Oct 10 2016
“The kids are hungry, the driver has a headache and everyone has to go to the bathroom. If you’re traveling by car on a holiday weekend, the last thing you want to find at a roadside rest stop is a long line for a toilet. Companies that run major highway service plazas in Japan go to considerable lengths to ensure you never will, as they compete for the coveted Japan Toilet Award from the transportation ministry…”
Sourced through the New York Times
Michel Baudin‘s comments: When at airports or museums, you find the Men’s room readily accessible while there is a long line of women waiting on the other side, you cannot help but blame the architects for lack of respect for humanity. The buildings may look great, and may even excel at their primary function — getting passengers on and off airplanes, or giving access to cultural treasures — but they suck at details that are vital to the basic, physical comfort of their users.
Capacity planning should not be based on building codes but on observations and measurements that show, for example, that women use restrooms 40% more often than men and for three times as long each visit. Then, if you know that peak usage is 600 men and 800 women per hour arriving independently, you can apply basic queueing theory to calculate the number of stalls needed to ensure that there is at least one available for an arriving customer 95% of the time.
According to the article, Nexco Central Nippon Expressway promises that patrons never wait more than two minutes. At their Neopasa Shimizu stop seen above, near Shizuoka, 25,000 people may stop on a weekend, and there are 72 stalls for women, compared with 14 stalls and 32 urinals for men. A screen mounted outside the restroom shows which stalls are free, with icons showing whether the available toilets are sitting or squatting.
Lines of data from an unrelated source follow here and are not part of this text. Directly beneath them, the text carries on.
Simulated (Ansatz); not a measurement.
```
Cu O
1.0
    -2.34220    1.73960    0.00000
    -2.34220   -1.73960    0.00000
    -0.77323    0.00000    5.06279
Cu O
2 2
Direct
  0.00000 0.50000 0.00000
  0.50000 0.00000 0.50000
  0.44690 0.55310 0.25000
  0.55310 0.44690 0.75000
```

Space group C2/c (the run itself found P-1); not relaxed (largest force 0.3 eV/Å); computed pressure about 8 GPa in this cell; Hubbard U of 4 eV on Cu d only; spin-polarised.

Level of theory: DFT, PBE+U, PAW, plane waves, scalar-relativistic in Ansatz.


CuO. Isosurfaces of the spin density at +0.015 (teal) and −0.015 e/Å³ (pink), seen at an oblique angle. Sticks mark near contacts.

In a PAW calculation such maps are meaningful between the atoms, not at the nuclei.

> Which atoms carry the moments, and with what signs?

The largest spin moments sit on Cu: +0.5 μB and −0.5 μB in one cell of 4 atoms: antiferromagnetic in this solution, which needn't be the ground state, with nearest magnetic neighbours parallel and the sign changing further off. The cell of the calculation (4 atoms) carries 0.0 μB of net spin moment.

Factories are also places where human beings spend 8-hour shifts, that architects and engineers must attend to. It’s not just production lines and machines. You have to have a plan for people entering the facility without being run over by trucks, store their personal belongings, change into work clothes, go to their work stations, eat use restrooms, and leave at the end of the shift. The best time to address these issues is upfront, when you build the plant. The cost of fixing errors afterwards can be prohibitive.
Three years ago, in a post on Kaizen in Japan Versus The Rest Of The World, I concluded with a discussion of “Kaizen that stinks” ((泥臭い改善, dorokusai kaizen), which was improvement activities on the kind of dirty jobs that do not receive much management attention. This kind of Kaizen, however, is a vehicle to accumulate the knowledge needed to design the kind of facilities hailed in this article.